Greek and unique

New Statesman
El Greco, The Opening of the Fifth Seal (The Vision of Saint John), 1608-14, © bpk, The Metropolitan Museum of Art, New York

The North Rhine-Westphalia region of Germany has a cluster of cities that are obscenely well served by public modern art galleries. Bonn has the airy Kunstmuseum Bonn, with its huge collection of expressionism; Cologne has the Museum Ludwig, with one of the most important collections of modern art in Europe; Duisburg the excellent Lehmbruck sculpture museum. 
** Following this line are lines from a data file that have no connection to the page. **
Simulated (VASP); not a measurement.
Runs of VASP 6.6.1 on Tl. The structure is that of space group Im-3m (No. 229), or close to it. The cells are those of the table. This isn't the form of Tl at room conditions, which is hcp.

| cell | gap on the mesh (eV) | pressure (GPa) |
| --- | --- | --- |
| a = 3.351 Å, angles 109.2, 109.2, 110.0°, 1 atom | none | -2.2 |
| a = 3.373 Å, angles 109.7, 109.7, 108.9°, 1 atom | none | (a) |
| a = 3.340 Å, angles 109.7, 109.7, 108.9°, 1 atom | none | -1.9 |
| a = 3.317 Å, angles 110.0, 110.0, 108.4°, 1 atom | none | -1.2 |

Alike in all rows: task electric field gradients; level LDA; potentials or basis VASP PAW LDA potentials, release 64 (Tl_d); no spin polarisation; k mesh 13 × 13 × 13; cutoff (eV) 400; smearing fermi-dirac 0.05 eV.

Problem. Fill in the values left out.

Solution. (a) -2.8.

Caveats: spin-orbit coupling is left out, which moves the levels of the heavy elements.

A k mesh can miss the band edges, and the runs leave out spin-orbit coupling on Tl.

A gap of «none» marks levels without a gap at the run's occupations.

Düsseldorf, meanwhile, on the eastern banks of the wide, grey Rhine is home to the  Kunstsammlung Nordrhein-Westfalen. Then there is the Kunsthalle Düsseldorf, for temporary exhibitions of contemporary art, and, downriver, the 1920s-era Museum Kunstpalast, half of which now houses a vast exhibition space opened in 2001.
 
It was here that journalists from across Europe converged on a bright, late-April morning for the press launch of “El Greco and Modernism” (on until 12 August), a wunderbar show that brings the work of the Cretan master (41 paintings) to the city for the first time in 100 years and displays it beside German modernists who had seen the touring show in 1912 and experienced a collective epiphany. You can see why – however much of El Greco’s work you have seen, his intense, mannerist style still provokes a double take. Can it really date from the 1500s? Even close up the paintings look electrifyingly fresh: you can imagine the impact they had on the avant-gardists. 
 
The Greek’s free style is a fortuitous collision of many traditions: origins as an icon painter in Crete, time spent in Italy and finally his years in Toledo. It’s Titian meets Byzantine; with elongated figures, prog-rock skies and luminescent colour. In The Opening of the Fifth Seal, a baggy-pyjamaed St John supplicates heavenward like a tele-evangelist. The pale limbs of Laocoön and his sons gyrate in an anguished interpretive dance. Black-bearded Spaniards, not Romans, jostle above a serene Jesus in The Disrobing of Christ, the red of his robe reflected symbolically in a soldier’s armour. 
 
There are some great 20th-century works here – Beckmann, Bloch and Kokoschka are highlights – and quite a few second-rate ones. But it’s the El Grecos you keep coming back to. He still stretches over the centuries to greet us, leaving his disciples way back in imperial Germany.